First it left the Queen of England hanging. Then it missed the Royal International Air Tattoo. But officials were still optimistic that the F-35 Lightning II would be ready in time for the crescendo of its United Kingdom tour: this week’s Farnborough International Airshow.
Even as late as Tuesday morning, the Pentagon said it “remained hopeful” that the Joint Strike Fighter would make what was supposed to be its international debut at one of the world’s largest aerospace showcases. But hours later, it announced that the F-35 would be a no-show.
Its absence is an embarrassment for a program that has a long and complicated past, checkered with cost overruns and delays. The latest problem began on June 23, when the engine of an F-35A, the Air Force’s variant of the plane, caught fire while preparing to take off at Eglin Air Force Base in Florida.
No one was injured. But the fleet was grounded as investigators worked to determine what caused the engine to catch fire.
While grounded, the F-35 missed the christening of the HMS Queen Elizabeth aircraft carrier at which it was expected, though never officially confirmed, to perform a flyover. The queen, however, was there, and christened her namesake with a bottle of whiskey.
The announcement that the F-35 would not appear at Farnborough came hours after the Defense Department said Tuesday the fleet could fly again under restrictions. That revived hopes that the Joint Strike Fighter would appear at the air show.
But at an afternoon news conference, a Pentagon spokesman, Rear Adm. John Kirby, said the F-35B, the Marine Corps variant of the fighter jet, would not make it overseas after all.

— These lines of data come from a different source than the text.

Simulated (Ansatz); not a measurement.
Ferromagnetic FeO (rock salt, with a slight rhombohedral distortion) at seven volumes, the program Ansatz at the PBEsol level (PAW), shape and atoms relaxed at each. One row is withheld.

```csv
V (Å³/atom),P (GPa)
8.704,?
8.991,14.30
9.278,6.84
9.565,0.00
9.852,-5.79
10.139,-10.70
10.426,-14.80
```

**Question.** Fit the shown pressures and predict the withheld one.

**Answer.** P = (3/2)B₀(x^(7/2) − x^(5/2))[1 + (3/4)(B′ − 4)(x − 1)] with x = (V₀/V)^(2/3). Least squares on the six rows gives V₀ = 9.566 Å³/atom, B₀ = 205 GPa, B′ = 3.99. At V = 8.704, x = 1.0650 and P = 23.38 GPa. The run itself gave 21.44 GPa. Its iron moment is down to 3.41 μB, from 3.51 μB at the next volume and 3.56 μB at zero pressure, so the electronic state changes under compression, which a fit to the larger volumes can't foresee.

“While we are disappointed, we remain fully committed to the program and look forward to future opportunities to showcase its capabilities to allies and partners,” he said. “We fully expect to work our way through this problem and restore the full operational capability in the near future.”
He said that “safety — as always — remains our top priority.”
Richard Aboulafia, an aerospace analyst at the Virginia-based Teal Group Corp., said that being a no-show was a “black eye, not a knife wound.”
“Nobody’s going to be making major strategic decisions, like a fighter buy, on the basis of an air-show appearance,” he said. “But the F-35 has its opponents, and you don’t want to give them any more ammo than they’ve already got.”
On Monday, Rep. James P. Moran (D-Va.), a senior member of the Appropriations subcommittee on defense, wrote to Pentagon officials, saying: “This most recent episode is only the latest in a series of highly disturbing developments, one that poses a grave risk to the personnel operating the aircraft and that should raise serious concerns about the viability of the program.”
In the news briefing, Kirby said that he did not forsee any disruptions in sales as a result of the problem, saying it “is not uncommon for new aircraft, new airframes, new capabilities, to have technological issues like this.”
The air show was seen as an important showcase for the F-35, which is being marketed overseas in an effort to bring down costs.
While the fleet was returned to flight status Tuesday morning, the Pentagon imposed restrictions that “will remain in effect until the root cause of the June 23 engine mishap is identified and corrected,” Kirby said in a statement early Tuesday.
The F-35, the Defense Department’s most expensive weapons program, is manufactured by Bethesda-based Lockheed Martin.
“While we were looking forward to the F-35 demonstration at Farnborough, we understand and support” the decision, the company said in a statement.